From: Stephen Nuchia (snuchia_at_[hidden])
Date: 2008-08-22 09:24:02
> Correct, it only prevents the compiler from reordering -
> it doesn't emit any fence instruction itself. You must
> use _mm_lfence/_mm_sfence/_mm_mfence if you want that.
> It just happens that for many things, fence instructions
> aren't needed on current x86 hardware.
This is correct as far as the take-home message is concerned but it is
not exactly right. The "Wintel" way of doing shared-memory
multiprocessing, as reflected in both the x86 instruction set
architecture and the implementation of all but the most exotic x86-based
systems, is based on a cache-coherent, write-through memory model.
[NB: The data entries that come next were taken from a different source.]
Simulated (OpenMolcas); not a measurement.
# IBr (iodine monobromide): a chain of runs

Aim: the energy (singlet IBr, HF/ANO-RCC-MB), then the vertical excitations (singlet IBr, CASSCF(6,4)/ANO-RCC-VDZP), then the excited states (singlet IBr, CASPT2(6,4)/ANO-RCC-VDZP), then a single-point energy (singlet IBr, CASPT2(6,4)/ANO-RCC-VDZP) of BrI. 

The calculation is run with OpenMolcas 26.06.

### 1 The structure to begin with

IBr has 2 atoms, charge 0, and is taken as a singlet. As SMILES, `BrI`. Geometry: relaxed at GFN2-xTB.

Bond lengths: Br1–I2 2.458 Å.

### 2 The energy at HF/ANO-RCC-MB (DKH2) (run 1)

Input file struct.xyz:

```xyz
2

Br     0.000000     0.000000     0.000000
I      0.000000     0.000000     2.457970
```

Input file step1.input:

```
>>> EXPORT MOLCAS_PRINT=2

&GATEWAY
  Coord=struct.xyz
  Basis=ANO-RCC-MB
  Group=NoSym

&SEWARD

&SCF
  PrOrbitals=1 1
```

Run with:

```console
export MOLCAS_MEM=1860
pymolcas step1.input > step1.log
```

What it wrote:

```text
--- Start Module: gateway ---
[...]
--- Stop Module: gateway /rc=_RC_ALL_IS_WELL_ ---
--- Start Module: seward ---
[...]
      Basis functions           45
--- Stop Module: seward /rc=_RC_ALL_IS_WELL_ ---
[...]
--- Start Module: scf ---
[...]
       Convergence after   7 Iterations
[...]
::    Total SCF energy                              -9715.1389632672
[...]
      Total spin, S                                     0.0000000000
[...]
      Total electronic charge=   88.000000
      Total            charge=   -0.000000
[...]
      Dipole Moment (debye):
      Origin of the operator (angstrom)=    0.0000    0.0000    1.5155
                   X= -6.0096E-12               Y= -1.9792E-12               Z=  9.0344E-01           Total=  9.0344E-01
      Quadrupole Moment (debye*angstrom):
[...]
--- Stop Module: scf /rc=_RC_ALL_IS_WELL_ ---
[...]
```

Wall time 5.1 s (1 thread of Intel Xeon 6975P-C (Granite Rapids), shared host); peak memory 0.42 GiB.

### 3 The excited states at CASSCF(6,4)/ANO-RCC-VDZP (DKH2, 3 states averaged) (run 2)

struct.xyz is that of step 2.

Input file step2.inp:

Current x86 hardware realizes this model -- the instruction set
architecture -- using a number of tricks at the microarchitecture level.
Those details change from one generation to the next but the ISA stays
(mostly) the same.
Under the coherent-cache model, changes to memory in one instruction
stream are visible to all other instruction streams on the system
immediately. There is no need for a fence *instruction*, it could have
no effect in this model. But there is still a need to prevent the
compiler from reordering the memory operations in an instruction stream.
Now, there are extensions to the instruction set, notably with SSE2+,
that provide an escape from the cache-coherent memory model. With those
come fence instructions, because you need them once you leave the
Following quoted from
Streaming instructions include the non-temporal stores MOVNTDQ, MOVNTI,
MOVNTPS, MOVNTPD, MOVNTSD, MOVNTSS and the MMX instruction MOVNTQ.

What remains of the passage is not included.